The checker method returns a decorator that looks for faults in the nodes. It will report if there are connection errors, node errors, notifications, or if the node mode has been changed:

@nodes.checker()
def main(self):
    ...

It only reports via the NOTIFICATION interface, unless specifically told to jump if there is a fault:

@nodes.checker(fail_return='DOWN')
def main(self):
    ...

The node checker should be run in all states.

Node and NodeManager classes¶

class guardian.NodeManager(nodes)¶

Manager interface to a set of subordinate Guardian nodes.

This should be instantiated with a list of node names to be managed. Node objects are instantiated for each node.

>>> nodes = NodeManager(['SUS_ITMX','SUS_ETMX'])
>>> nodes.init()                   # initialize (handled automatically in daemon)
>>> nodes.set_managed()            # set all nodes to be in MANAGED mode
>>> nodes['SUS_ETMX'] = 'ALIGNED'  # request state of node
>>> nodes['SUS_ITMX'] = 'ALIGNED'  # request state of node
>>> nodes.arrived                  # True if all nodes have arrived at their
                                   # requested states
>>> nodes.check_fault()            # Check for management-related "faults" in all nodes

init()¶

Initialize all nodes.

Under normal circumstances, i.e. in a running guardian daemon, node initialization is handled automatically. This function therefore does not need to be executed in user code.

set_managed(nodes=None)¶

Set all nodes to be managed by this manager.

names can be a list of node names to set managed.

release(nodes=None)¶

Release all nodes from management by this manager.

nodes can be a list of node names to release.

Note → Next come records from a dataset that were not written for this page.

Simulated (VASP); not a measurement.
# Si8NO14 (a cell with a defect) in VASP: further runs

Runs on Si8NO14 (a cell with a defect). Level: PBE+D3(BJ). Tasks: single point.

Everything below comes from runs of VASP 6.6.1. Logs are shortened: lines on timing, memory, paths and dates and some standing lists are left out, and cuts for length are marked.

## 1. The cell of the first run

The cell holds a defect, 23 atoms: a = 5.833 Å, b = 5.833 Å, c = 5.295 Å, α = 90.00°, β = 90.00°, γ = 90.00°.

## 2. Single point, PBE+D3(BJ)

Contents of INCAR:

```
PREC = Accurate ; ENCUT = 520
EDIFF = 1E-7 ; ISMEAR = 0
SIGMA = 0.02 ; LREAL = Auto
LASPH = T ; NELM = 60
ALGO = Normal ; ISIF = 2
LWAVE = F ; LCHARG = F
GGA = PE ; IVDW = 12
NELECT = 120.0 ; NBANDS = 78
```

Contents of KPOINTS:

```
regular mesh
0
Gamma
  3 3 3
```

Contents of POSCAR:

arrived¶: Return True if all nodes have arrived at their requested state.

completed¶: Return True if all nodes are arrived and done.

get_stalled_nodes()¶: Return a list of all stalled nodes.

revive_all()¶: Revive all stalled nodes.

not_ok()¶: Return set of node names not currently reporting OK status.

check_fault()¶

Check fault status of all nodes.

Runs check_fault() method for all nodes. Returns True if any nodes are in fault.

checker(fail_return=None)¶

Return GuardStateDecorator for checking fault status of Nodes.

node_manager is a Node or NodeManager object with a check_fault() method. Returns a GuardStateDecorator with it’s pre_exec method set to be the check_fault method. The “fail_return” option should specify an alternate return value for the decorated state method in case the check fails (i.e. a jump state name) (default None).

class guardian.Node(name)¶

Manager interface to a single Guardian node.

>>> SUS_ETMX = Node('SUS_ETMX')  # create the node object
>>> SUS_ETMX.init()              # initialize (handled automatically in daemon)
>>> SUS_ETMX.set_managed()       # set node to be in MANAGED mode
>>> SUS_ETMX.set_request('DAMPED') # request DAMPED state from node
>>> SUS_ETMX.arrived             # True if node arrived at requested state
>>> SUS_ETMX.check_fault()       # Check for management-related "faults" in the Node
>>> SUS_ETMX.release()           # release node from management

name¶: Node name

init()¶

Initialize the node.

Under normal circumstances, i.e. in a running guardian daemon, node initialization is handled automatically. This function therefore does not need to be executed in user code.

OP¶: node OP

MODE¶: node MODE

managed¶: True if node is MANAGED

MANAGER¶: MANAGER string of node

set_managed()¶: Set node to be managed by this manager.

release()¶: Release node from management by this manager (MODE=>AUTO).

i_manage¶: True if node is being managed by this system

ERROR¶: True if node in ERROR.

NOTIFICATION¶: True if node NOTIFICATION present.

OK¶: Current OK status of node.

REQUEST¶: Current REQUEST state of node.

request¶: Current REQUEST state of node.

set_request(state)¶: Set REQUEST state for node.

STATE¶: Current STATE of node.

state¶: Current STATE of node.

TARGET¶: Current TARGET state of node.

arrived¶

True if node STATE equals the last manager-requested state.

NOTE: This will be False if STATE == REQUEST but REQUEST was not last set by this Node manager object. This prevents false positives in the case that the REQUEST has been changed out of band.

STATUS¶: Current STATUS of node.

done¶

True if STATUS is DONE.

A state is DONE if it is the requested state and the state method has returned True.

completed¶: True is node has arrived at the request state, and state is done.

STALLED¶

True if the node has stalled in the current state.

This is true when STATE == TARGET != REQUEST, which is typically the result of a jump transition while in managed mode.

revive()¶

Re-request last requested state.

The last requested state in this case is the one requested from this Node object.

Useful for reviving stalled nodes, basically counteracting the stalling that is the effect of a jump transition while being in MANAGED mode. See the ‘STALLED’ property.

check_fault()¶

Return fault status of node.

Runs a series of checks on the “management status” of the node, and returns True if any of the following checks fail:

node still alive and running

node does not show ERROR status

REQUEST hasn’t deviated from last set value

if node had been set MANAGED, it is still set, and MANAGER hasn’t changed

node has no notifications (failure does not produce fault)

Any failure of the above also produces a NOTIFICATION message.